Validity - Tests are popular assessment tools used in occupational and education settings. One of the primary requirements a test must meet is validity, that is, a test must measure what it claims to measure. A driving test, for example, is supposed to measure one’s driving capabilities, and not one’s physical appearance. Similarly, a final exam in a chemistry course needs to include items that measure the subject matter taught.
Assessing validity - Validity may be assessed in several ways. For example, asking subject matter experts whether the test measures what it claims to measure (content validity), or assessing the correlation between test scores and another criterion (criterion validity). An example of criterion validity is assessing the accident rate of people who passed a driving test versus those who did not, assuming that those who passed are supposed to have fewer accidents.
Face validity - Another topic discussed in the following article is that of face validity, a term that does not refer to what a test measures, rather to what it appears to measure. Usually this type of validity is related to the test takers, that is, whether the test is perceived by its takers to measure what it is supposed to measure.
Importance of face validity – The perceived Importance of an assessment tool is of great value since a test that is not perceived as relevant and seems juvenile, for example, may result in lowered motivation or cooperation from the test taker. In such a case, test validity may be jeopardized.
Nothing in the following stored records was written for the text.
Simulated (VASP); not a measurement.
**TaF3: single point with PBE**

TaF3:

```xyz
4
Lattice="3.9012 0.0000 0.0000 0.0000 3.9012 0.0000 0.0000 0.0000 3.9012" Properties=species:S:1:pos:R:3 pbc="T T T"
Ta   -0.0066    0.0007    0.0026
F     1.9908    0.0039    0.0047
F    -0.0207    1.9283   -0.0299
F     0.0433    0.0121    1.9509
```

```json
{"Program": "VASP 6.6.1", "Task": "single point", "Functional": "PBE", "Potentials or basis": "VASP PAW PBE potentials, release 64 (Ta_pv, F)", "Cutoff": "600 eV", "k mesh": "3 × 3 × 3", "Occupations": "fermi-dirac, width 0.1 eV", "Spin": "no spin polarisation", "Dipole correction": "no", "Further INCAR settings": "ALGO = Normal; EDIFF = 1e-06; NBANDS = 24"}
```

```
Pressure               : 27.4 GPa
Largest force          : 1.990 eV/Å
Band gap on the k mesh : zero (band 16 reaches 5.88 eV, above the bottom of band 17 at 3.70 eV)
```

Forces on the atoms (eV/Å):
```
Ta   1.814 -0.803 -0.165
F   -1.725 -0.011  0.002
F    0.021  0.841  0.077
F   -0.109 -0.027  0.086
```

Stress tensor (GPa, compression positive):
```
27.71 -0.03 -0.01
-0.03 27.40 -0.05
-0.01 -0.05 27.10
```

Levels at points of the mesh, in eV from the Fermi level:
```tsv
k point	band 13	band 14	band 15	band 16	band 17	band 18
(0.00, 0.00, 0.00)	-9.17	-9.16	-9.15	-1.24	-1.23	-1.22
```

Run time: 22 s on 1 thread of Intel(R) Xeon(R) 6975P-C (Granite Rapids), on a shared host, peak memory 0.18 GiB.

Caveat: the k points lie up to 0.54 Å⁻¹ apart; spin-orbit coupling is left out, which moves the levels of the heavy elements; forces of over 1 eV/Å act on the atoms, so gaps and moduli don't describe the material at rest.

For example, projective tests are known for their low face validity when used for recruiting purposes. When people are given the task of drawing a person or a tree, or are asked to tell a story based on a vague black and white picture, they often do not understand the connection between the task at hand and possible occupational requirements. Therefore, even a suitable candidate may take offense or not take the test seriously causing the outcome to be an assessment that is possibly different from the one that would have resulted were the same candidate to understand and believe in the significance of the assessment task. Such a situation may result in incorrect assessment of suitable candidates, thus harming the test’s validity.
A study conducted in France by Born and Derous (2005) found that explanations given about the assessment process and the use of the assessment tool impacted test takers’ motivation and performance. Test takers who were provided with an explanation about the test they were about to take exerted greater effort and produced behaviors that were more representative of their true potential.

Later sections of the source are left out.